By the time my mind caught up with my hands, we were in the ICU. Forty-eight hours, touch and go. Strangers I had never met and would never see again sat with her through two nights, adjusting, watching her, watching the monitors, watching my wife’s face, watching mine.
I had spent the decade before becoming competent at things — how to read a room, build a plan, hold a line. None of it was any use. I could not undo what had been given to her. I could not make a number on a screen rise. I could not pretend to my wife that I was not afraid.
What I could do was sit. I could hold my wife’s hand. I could keep my voice low when a nurse came back with new numbers. I could be, for the people I loved, the still point in a room that wasn’t. At the end of the second night, when she opened her eyes and looked at us as though returning, I let her sleep on my chest the way I had when she was three days old.
I marvel, to this day, at those doctors and nurses. The grit of them. Their expertise. The generosity — strangers giving everything they had to a child not theirs, on nights when their own families were asleep without them. The pill meant to protect her on the way to her grandfather had nearly taken her. What brought her back was the thing her grandfather had been modeling all his life: presence under pressure, given freely, with skill.
That is what my father has been doing all along. The eight things were one thing in different lights — what lets a person be present when there is nothing else to give. He had been showing me, all my life, what to do when competence and confidence run out.
• • •
My daughter is twenty-six now. Her brothers are twenty-three and twenty. They watch with full awareness, the way I watch my father. My wife has lived inside that picture for three decades. We raised our three inside the limits of what we had, the way he raised me inside his — give what you have as though it is all for them, and never claim the giving, so children feel the love and not your limits.
The conversation about what it means to be a man right now is loud and all around us. In one extreme, a man is respected when he is dominant, self-centered and loud — a physically strong and violent engine who will protect his own and will be celebrated for lacking empathy, compassion, and any sense of common good. In another telling, there is a deep suspicion that anything called masculine is a problem for humanity.
I disagree with this entire spectrum of opinion – learning from my first and other great leaders in my life.
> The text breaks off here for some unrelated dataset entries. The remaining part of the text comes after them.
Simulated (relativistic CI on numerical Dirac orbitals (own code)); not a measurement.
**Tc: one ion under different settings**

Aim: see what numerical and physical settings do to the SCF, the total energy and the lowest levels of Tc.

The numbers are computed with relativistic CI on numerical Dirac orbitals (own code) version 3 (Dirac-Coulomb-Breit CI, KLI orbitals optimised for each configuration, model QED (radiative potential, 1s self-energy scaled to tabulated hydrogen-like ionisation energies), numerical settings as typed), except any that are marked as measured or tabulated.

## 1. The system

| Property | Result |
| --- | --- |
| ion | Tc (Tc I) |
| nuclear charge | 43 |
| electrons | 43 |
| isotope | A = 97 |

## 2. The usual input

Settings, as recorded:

To be a man, in the only way worth aspiring to, is neither to dominate nor to disappear. It is to be present, accountable, generous, and steady — and to do it without making the doing a story; to use your strengths, resources, and powers to take care of those in your care — your family, our community, our nation, and our world.
A good man is known by his presence. By what he does on the worst day, in a waiting room, when no one is keeping score.
Happy Father’s Day, Papa!
• • •
Thank you for reading, and Happy Father’s Day!